Analysis
Analysis lets you compare search results across different configurations to understand how changes impact result rankings. It answers questions like:
- How much do results change when I modify my ranking model?
- Are the top results stable between my baseline and candidate configurations?
- Which queries are most affected by a configuration change?
How Analysis Works
An analysis compares query executions between a baseline configuration and one or more candidate configurations. For each query, Releval:
- Executes the query using each configuration (endpoint + query template)
- Collects the ranked results
- Computes overlap and similarity metrics between baseline and candidate results
Creating an Analysis
Live Execution
Create an analysis that executes queries in real-time against your endpoint:
curl -X POST "https://${RELEVAL_HOST}/api/v1/analysis" \
-H 'Content-Type: application/json' \
-H "Authorization: Bearer ${TOKEN}" \
-d '{
"name": "Ranking Model Comparison",
"endpoint_id": "${ENDPOINT_ID}",
"query_set_id": "${QUERY_SET_ID}",
"baseline": "${BASELINE_TEMPLATE_ID}",
"query_template_ids": ["${BASELINE_TEMPLATE_ID}", "${CANDIDATE_TEMPLATE_ID}"]
}'
You nominate one of the query templates as the baseline; the others are scored against it. Every query in the query set runs through every template, then the candidate results are compared against the baseline's.
From File Upload
Upload pre-computed execution results for analysis. The file must be JSON Lines; each line contains a query execution and its results.

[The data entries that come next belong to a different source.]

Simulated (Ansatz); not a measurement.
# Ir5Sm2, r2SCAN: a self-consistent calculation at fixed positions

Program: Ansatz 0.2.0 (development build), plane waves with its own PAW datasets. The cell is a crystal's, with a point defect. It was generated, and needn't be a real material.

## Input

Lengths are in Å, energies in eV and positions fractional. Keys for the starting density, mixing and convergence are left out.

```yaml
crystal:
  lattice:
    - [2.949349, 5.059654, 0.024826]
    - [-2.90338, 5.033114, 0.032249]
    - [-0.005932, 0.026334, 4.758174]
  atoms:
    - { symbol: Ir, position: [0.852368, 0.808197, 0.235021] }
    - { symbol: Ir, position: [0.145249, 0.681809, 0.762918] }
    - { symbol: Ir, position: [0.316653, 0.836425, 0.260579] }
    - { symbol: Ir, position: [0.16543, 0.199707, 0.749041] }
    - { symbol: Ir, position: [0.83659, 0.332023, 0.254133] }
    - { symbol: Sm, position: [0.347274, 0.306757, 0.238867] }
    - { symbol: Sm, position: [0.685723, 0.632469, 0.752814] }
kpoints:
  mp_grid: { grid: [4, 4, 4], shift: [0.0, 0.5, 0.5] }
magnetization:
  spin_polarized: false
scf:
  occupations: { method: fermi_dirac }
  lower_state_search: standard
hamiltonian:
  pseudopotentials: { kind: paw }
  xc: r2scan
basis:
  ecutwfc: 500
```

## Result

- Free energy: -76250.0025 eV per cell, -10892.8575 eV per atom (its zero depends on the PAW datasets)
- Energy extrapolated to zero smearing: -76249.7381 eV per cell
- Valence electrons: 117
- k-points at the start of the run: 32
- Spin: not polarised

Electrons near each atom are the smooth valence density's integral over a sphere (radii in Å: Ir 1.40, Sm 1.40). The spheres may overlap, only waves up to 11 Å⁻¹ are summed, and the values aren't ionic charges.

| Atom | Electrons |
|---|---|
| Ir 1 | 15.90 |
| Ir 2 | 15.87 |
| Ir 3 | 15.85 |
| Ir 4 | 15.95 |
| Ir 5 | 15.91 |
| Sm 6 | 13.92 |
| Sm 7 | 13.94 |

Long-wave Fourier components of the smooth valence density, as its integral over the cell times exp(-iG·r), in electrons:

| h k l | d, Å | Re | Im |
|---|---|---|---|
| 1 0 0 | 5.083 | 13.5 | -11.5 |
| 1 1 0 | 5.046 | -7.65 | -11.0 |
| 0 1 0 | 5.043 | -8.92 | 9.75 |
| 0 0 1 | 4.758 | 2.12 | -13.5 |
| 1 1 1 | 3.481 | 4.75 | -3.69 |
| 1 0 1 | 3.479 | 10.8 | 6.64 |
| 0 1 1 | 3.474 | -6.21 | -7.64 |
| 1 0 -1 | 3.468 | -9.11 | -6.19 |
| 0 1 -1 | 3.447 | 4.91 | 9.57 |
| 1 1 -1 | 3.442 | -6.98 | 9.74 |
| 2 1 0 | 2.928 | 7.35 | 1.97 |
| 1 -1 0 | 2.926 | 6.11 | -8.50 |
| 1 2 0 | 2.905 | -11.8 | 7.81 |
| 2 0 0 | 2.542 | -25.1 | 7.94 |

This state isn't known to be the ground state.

curl -X POST "https://${RELEVAL_HOST}/api/v1/analysis/upload" \
-H "Authorization: Bearer ${TOKEN}" \
-F 'name=Imported Analysis' \
-F 'input=@executions.jsonl'
Analysis Metrics
Rank-Biased Overlap (RBO)
RBO measures how similar two ranked lists are, with a bias toward the top of the list. It returns a value between 0 and 1:
- 1.0 — identical rankings
- 0.0 — completely different rankings
RBO uses a persistence parameter p (default 0.9) that controls how much weight is given to
top-ranked results versus deeper results. A higher p considers more of the list; a lower p
focuses on the very top.
See Metrics for the mathematical definition.
Exact Top-N Matches
Counts how many candidates appear at the exact same position in both the baseline and candidate result lists. This is a strict measure — a candidate must be at the same rank in both lists to count.
Viewing Analysis Results
List Analyses
curl "https://${RELEVAL_HOST}/api/v1/analysis" \
-H "Authorization: Bearer ${TOKEN}"
Get Analysis Details
curl "https://${RELEVAL_HOST}/api/v1/analysis/${ANALYSIS_ID}" \
-H "Authorization: Bearer ${TOKEN}"
Check Analysis Status
Analysis runs asynchronously. Check its progress:
curl "https://${RELEVAL_HOST}/api/v1/analysis/${ANALYSIS_ID}/status" \
-H "Authorization: Bearer ${TOKEN}"
View Query-Level Metrics
See how each individual query performed:
curl "https://${RELEVAL_HOST}/api/v1/analysis/${ANALYSIS_ID}/metrics?query_name=running+shoes" \
-H "Authorization: Bearer ${TOKEN}"
Browse Executions
View the actual query executions (paginated):
curl "https://${RELEVAL_HOST}/api/v1/analysis/${ANALYSIS_ID}/executions?page=1&page_size=20" \
-H "Authorization: Bearer ${TOKEN}"
Use Cases
A/B Testing Ranking Models
- Create two query templates — one for your current ranking logic, one for the new model
- Run an analysis with the current template as baseline
- Review RBO scores to see how much results differ
- Focus on queries with low RBO to understand where the new model diverges most
Validating Index Changes
Before deploying a schema or mapping change:
- Run an analysis against the current index
- Apply the change to a staging index
- Run another analysis against the staging index
- Compare metrics to verify results are stable or improved